Organisations produce a lot of content. This is old news. Nothing new about it. The average office employee gets tons of e-mails every day. Dozens or maybe 100s. Add all of these to the e-mail responses, reports and other types of content that the same employee produces each day. For a multinational corporation with thousands of employees, it is enough to fill server farms all over the world, particularly as you add in rich media like images and audio-video files. However, the proliferation of content produces an even greater concern: finding information when you need it and sharing it with the right people.
For CIOs dealing with current and future IT needs in their companies and CEOs seeking to keep their companies competitive, bringing order into the growing volumes of content is a key concern, but one that can easily be handled through the use of enterprise content management (ECM) tools.

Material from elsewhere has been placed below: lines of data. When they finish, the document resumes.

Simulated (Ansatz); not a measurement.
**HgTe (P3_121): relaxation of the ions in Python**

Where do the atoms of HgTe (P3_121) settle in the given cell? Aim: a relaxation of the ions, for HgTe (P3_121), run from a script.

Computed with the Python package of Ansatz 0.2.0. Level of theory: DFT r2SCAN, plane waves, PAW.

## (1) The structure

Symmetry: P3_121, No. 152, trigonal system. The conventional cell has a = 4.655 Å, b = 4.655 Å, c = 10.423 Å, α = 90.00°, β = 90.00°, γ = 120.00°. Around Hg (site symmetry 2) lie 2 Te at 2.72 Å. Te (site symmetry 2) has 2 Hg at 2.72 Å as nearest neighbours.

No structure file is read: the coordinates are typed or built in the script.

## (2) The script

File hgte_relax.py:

Any company seeking to stay competitive today - getting a firm grasp of company content so that it can be found and shared easily is no longer an option; the bottom line depends on it. Indeed, IT professionals surveyed recently point to poor use of organisational knowledge as the number one danger of "continued content chaos" in their organisations. Among the 450 recipients of a recent survey put out by AIIM, an independent content management organisation, more than two-thirds believed their offices would gain efficiencies of at least 30 percent if employees could find internal information and documents as quickly and as easily as they find information on the Web.
And for customer-facing staff that need quick access to customer-related and case-related information, those efficiencies are regarded as even more important. In a company with high levels of customer service needs, service and response times depend greatly on timely access to information.
The AIIM survey sought to quantify the benefits of adopting an ECM system, particularly when compared to the alternative of letting content multiply on its own. For example, unmanaged content fills storage media and IT infrastructures to capacity. Productivity suffers when employees tire of looking for information that should be easily accessible.
And in the area of compliance, companies can't answer requests for content in litigation or they can be the victims of data leaks that can be costly or embarrassing such as a WikiLeaks event. As CFOs prepare for the next fiscal year's budgets, they need to consider the ramifications of failing to address these issues.
Gaining in popularity
Although ECM systems are gaining in popularity as a way to circumvent these types of events, perhaps an even more compelling case for enterprise-wide content management can be made around social collaboration among employees. Innovation thrives on employees and teams working effortlessly together and being able to form into effective project teams quickly on an ad hoc basis as market conditions change.